Days after he became the first Republican House Member to announce his exit in 2010, the ranking Republican on the House Intelligence Committee revealed to HUMAN EVENTS that he had his own choice to be CIA director: Democratic Rep. Jane Harman of California.
Despite obvious differences on issues, Rep. Pete Hoekstra (R.-Mi) told us, “Jane is excellent on intelligence issues and you’ll recall that she was removed from the Intelligence Committee because she refused to dance to Nancy Pelosi’s tune.” Hoekstra added that he made the recommendation of Harman in a telephone call to incoming White House Chief of Staff Rahm Emmanuel.
Harman (lifetime American Conservative Union rating: 28%) has compiled a liberal record after seven terms in the House. But when it comes to national security, she has said “I live and breathe security 24-7.” The Californian supported giving authority to the national intelligence director and unifying intelligence resources. She also has been a consistent supporter of the U.S. action in Iraq.
“Her bipartisanship and pragmatism occasionally rankled other Democrats on the committee,” concluded the Almanac of American Politics, noting Harman’s close collaboration with Hoekstra on security issues and with other Republicans such as fellow Californian Dan Lungren on cargo-container screening. In ’06, with Pelosi calling the shots, Harman was passed over for the Intelligence Committee chairmanship in favor of the more partisan Rep. Sylvestre Reyes (D-Tx).
Hoekstra (lifetime American Conservative Union rating: 91%) recently announced he was stepping down from the 2nd District seat he has held since 1992. That year, first time-candidate and small businessman Hoekstra came out of nowhere to unseat the late National Republican Congressional Committee Chairman Guy Vander Jagt in the GOP primary.
Hoekstra chaired the Oversight and Investigations Subcommittee of the House Education and the Workforce Committee in 1995. In that capacity, he led the investigation that resulted in the ouster of the late Teamster Union President Ron Carey and a new election that ended with the election of present Teamsters President James P. Hoffa. (“Pete Hoekstra is owed a tip of the hardhat from every Teamster for what he did,” Hoffa later told me).

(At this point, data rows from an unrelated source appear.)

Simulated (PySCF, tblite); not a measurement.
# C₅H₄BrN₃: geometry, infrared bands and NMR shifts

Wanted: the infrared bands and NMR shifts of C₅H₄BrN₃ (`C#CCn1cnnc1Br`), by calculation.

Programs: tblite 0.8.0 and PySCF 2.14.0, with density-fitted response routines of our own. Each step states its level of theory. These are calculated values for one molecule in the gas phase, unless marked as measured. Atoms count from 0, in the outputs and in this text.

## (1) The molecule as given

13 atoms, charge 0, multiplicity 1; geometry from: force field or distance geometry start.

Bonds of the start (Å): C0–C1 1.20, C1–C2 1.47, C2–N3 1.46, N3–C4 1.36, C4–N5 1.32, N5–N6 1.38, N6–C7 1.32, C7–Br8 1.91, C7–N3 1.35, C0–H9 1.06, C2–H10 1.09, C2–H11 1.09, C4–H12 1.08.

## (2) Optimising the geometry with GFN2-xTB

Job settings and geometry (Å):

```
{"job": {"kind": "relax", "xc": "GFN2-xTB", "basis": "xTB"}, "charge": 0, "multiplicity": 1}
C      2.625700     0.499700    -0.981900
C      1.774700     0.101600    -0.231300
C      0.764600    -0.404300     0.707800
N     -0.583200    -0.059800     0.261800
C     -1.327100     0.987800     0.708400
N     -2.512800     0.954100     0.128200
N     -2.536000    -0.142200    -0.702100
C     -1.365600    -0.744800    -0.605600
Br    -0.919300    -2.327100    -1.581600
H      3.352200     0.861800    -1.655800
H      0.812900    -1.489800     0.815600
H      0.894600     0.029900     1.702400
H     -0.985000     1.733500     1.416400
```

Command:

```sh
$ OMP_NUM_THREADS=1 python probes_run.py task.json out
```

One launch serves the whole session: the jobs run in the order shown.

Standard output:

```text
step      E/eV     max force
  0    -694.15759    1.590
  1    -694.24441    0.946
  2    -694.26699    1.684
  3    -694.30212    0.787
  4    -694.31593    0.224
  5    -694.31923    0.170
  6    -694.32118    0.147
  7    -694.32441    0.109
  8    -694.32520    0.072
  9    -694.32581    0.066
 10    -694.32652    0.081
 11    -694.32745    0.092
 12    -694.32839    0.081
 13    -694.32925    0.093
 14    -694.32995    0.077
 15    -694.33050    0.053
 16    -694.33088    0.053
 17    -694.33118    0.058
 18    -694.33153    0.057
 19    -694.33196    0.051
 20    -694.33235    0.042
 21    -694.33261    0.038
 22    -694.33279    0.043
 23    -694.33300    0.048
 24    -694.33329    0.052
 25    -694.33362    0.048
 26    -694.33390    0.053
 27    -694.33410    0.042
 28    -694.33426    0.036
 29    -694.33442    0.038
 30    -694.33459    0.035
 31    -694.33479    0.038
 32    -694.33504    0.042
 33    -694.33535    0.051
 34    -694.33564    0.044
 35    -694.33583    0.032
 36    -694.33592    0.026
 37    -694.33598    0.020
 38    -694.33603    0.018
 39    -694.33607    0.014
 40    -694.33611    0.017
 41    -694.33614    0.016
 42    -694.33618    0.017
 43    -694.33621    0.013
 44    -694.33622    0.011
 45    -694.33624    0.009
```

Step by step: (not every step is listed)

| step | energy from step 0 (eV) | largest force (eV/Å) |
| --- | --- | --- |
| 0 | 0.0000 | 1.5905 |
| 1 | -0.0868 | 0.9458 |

But Hoekstra was also criticized for never getting the Justice Department to secure any indictments against anyone connected with the Teamster funds-for-Democratic cash scandal. He said that he backed off from pursuing any legal action against any of the figures involved — particularly Clinton White House Deputy Chief of Staff Harold Ickes — because “the Justice Department told us to lay off, they were handling it, and we didn’t have to do anything. They never came through. The moral of the story is never trust the Department of Justice.”
Hoekstra also said he is considering a bid for governor of Michigan in 2010.